Who Was the Last President to Have a Great Second Term?

by Burt on November 26, 2012

Calvin Coolidge (1925-1929). Since Coolidge only served part of a first term (after Harding died), his case is unusual. But Coolidge finished his second term with the lowest misery index (unemployment plus inflation) of any president in the last one hundred years. He lowered tax rates, cut federal spending, and had budget surpluses every year of his presidency.

Seven presidents since Coolidge (Obama will be the eighth) had second terms, and these second terms showed mixed success at best and more often disastrous problems.

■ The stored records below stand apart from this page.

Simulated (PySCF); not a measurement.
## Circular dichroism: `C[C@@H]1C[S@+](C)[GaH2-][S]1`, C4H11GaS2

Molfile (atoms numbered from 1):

FDR in his second term tried packing the Supreme Court. And when the Senate shot that down, he then tried “purging” those Democrats who opposed him by campaigning against them for re-election. However, almost all of his Democratic opponents won anyway. The next two-termer was Harry Truman, who fought the Korean War during his second term, and ended his presidency with almost the lowest approval ratings in modern U.S. history. Eisenhower had a recession in his second term, and his party lost 47 seats in the off-year elections during that beleaguered term. Nixon, of course, had to resign during his second term. Reagan’s second term was a mixture of good policies and the problems of Iran Contra. Clinton was impeached during his last years in office. George W. Bush lost control of both the House and the Senate during his second term, and his approval ratings were barely better than Nixon’s and Truman’s.

Unlike most of our last seven two-term presidents, Coolidge did not get a big head when he was re-elected—even though he won in a landslide vote. He did not try to expand the federal government, and when others tried, he vetoed their bills. Under Coolidge, and his predecessor Warren Harding, the federal budget was cut in half and tax rates were slashed across the board. Most Americans under Coolidge paid no income tax at all, and yet revenue from income taxes increased because the economy expanded so rapidly under his quiet, but effective leadership.

In the 1800s, those two-term presidents who, like Coolidge, supported limited government often had successful presidencies as well. Andrew Jackson, for example, cut federal spending so effectively in his second term that the U.S. for the only time in its history eliminated its entire national debt and began running budget surpluses. President Grant, in his second term, signed a bill called the Specie Resumption Act that backed our Civil War greenbacks with gold—a bold move that protected our nation from inflation.

President Obama seems determined to do much expanding of the federal debt during his second term, but the history of the presidency over the last hundred years tells us that those presidents who do that do so at their peril. Calvin Coolidge may not be glamorous, but he fared well by stressing freedom for his countrymen, not “signature spending programs” to “enhance his legacy.”